Query metadata tables feature

Apache Iceberg stores extensive metadata for its tables. From Hive and Impala, you can query the metadata tables as you would query a regular table. For example, you can use projections, joins, filters, and so on.

The following Iceberg metadata tables are available from Hive and Impala:

entries
files
manifests
partitions
snapshots

The following additional Iceberg metadata tables are available from Impala:

history
all_data_files
all_entries
all_manifests

For more information about querying Iceberg metadata, see the Apache Iceberg Spark documentation.

Hive and Impala Syntax

To reference a metadata table, use the full name of the table as shown in the following syntax:

<DATABASE_NAME>.<TABLE_NAME>.<METADATA_TABLE_NAME>

Hive and Impala Example:

SELECT * FROM default.table_a.files;

You can select any subset of the columns or all of them using ‘*’. In comparison to regular tables, running a SELECT * from Impala on metadata tables always includes complex-typed columns in the result. The Impala query option, EXPAND_COMPLEX_TYPES only applies to regular tables. However, Hive always includes complex columns irresepctive of whether SELECT queries are run on regular tables or metadata tables.

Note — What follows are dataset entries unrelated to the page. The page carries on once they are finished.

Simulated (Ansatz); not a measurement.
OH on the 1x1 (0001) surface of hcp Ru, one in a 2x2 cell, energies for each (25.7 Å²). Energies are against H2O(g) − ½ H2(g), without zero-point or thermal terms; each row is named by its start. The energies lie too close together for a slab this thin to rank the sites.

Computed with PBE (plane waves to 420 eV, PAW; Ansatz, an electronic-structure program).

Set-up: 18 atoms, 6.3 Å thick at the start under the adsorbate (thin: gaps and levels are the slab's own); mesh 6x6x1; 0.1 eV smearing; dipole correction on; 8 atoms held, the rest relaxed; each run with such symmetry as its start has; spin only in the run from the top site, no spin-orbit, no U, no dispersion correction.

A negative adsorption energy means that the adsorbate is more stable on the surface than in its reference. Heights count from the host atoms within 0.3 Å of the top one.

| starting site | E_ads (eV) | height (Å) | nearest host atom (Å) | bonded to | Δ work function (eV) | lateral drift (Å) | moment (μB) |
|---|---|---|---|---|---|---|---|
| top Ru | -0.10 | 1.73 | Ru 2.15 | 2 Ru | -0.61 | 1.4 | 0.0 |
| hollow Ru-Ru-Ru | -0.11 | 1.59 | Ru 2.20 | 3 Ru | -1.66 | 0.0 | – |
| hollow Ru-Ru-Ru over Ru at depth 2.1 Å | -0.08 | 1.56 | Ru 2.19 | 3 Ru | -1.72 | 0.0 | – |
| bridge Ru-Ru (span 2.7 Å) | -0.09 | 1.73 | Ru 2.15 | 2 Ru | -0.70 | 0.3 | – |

For Impala queries that have a mix of regular tables and metadata tables, a SELECT * expression where the sources are metadata tables always includes complex types, whereas for SELECT * expressions where the sources are regular tables, complex types are included only if the EXPAND_COMPLEX_TYPES query option is set to 'true'.

In the case of Hive, columns with complex types are always included.

You can also filter the result set using a WHERE clause, use aggregate functions such as MAX or SUM, JOIN metadata tables with other metadata tables or regular tables, and so on.

Example:

SELECT
    s.operation,
    h.is_current_ancestor,
    s.summary
FROM default.ice_table.history h
JOIN default.ice_table.snapshots s
  ON h.snapshot_id = s.snapshot_id
WHERE s.operation = 'append'
ORDER BY made_current_at;

Limitations

The following types are not supported: ARRAY, MAP, BINARY
Nested types are not expanded by default when you execute a SELECT *.
You cannot explore the tables. For example, you cannot list the available metadata tables or describe the tables.